[FOM] T + ~Con(T) Refutes Its Goedel Sentence

[Richard Heck]

The purpose of this post is simply to make something explicit that 
emerged from the discussion last week of PA + ~Con(PA), and to correct 
something silly that I said.

The general observation, which is presumably well-known, but which I've 
never seen mentioned in the textbooks from which I've taught, is that, 
for sufficiently strong T, T + ~Con(T) proves the negation of that 
theory's Goedel sentence. This gives a nice example of why 
omega-consistency really is needed for Goedel's proof of the first 
incompleteness theorem and therefore of why Rosser's improvement really 
is an improvement.

To fill in a few details, let T be an r.e. theory containing R, and let 
G(T) be its Goedel sentence (for some choice of a provability 
predicate). Recall that Goedel's proof of G1 divides into two parts:

(i) If T is consistent, then T does not prove G(T).
(ii) If T is omega-consistent, then T does not prove ~G(T).
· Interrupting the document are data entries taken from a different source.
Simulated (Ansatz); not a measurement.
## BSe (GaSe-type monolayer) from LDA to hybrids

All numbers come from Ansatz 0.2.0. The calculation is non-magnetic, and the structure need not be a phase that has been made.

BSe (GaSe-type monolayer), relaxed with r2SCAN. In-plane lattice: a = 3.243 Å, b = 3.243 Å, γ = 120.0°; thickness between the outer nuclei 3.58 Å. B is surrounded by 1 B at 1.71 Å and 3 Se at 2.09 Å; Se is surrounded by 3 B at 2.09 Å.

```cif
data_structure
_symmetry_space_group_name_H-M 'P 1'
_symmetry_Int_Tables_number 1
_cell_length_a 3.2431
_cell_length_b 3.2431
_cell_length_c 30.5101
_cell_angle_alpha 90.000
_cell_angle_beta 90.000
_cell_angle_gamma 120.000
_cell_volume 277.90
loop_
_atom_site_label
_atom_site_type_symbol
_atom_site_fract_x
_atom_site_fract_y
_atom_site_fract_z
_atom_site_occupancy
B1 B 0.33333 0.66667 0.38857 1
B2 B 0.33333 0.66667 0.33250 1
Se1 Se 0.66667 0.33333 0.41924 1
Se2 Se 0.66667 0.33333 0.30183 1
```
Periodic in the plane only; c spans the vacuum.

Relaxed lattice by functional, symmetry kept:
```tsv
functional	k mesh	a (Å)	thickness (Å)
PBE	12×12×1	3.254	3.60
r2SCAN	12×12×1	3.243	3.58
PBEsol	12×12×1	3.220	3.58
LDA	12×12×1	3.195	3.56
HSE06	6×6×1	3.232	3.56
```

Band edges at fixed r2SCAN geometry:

Let T~ be T + ~Con(T). Then since T~ is consistent if T is, T~ never 
proves G(T~), if T is consistent. However, since T~ is 
omega-inconsistent, Goedel's proof leaves open the possibility that T~ 
proves ~G(T). Which, as we shall now see, it will, if T is sufficiently 
strong (and "contains I\Sigma_1" will be more than sufficient).

Proof: As Arnon observed, if T is sufficiently strong, then T will prove 
G(T) <--> Con(T). Now T~ proves ~Con(T), trivially. But it also proves 
Con(T~) --> Con(T), almost equally trivially. So T~ proves ~Con(T~). But 
then, if T is sufficiently strong, so is T~, so T~ proves G(T~) <--> 
Con(T~) and so proves ~G(T~).

As I said, nothing terribly surprising, really, but a nice example.

Just historically: Does anyone know if this was known, say, before Rosser?

One related question: If I am not mistaken, the claims made right before 
the proof, that are central to G2, can be strengthened: If T is 
sufficiently strong, then T proves G(U) <--> Con(U), for ANY r.e. theory 
U. Right?

Richard Heck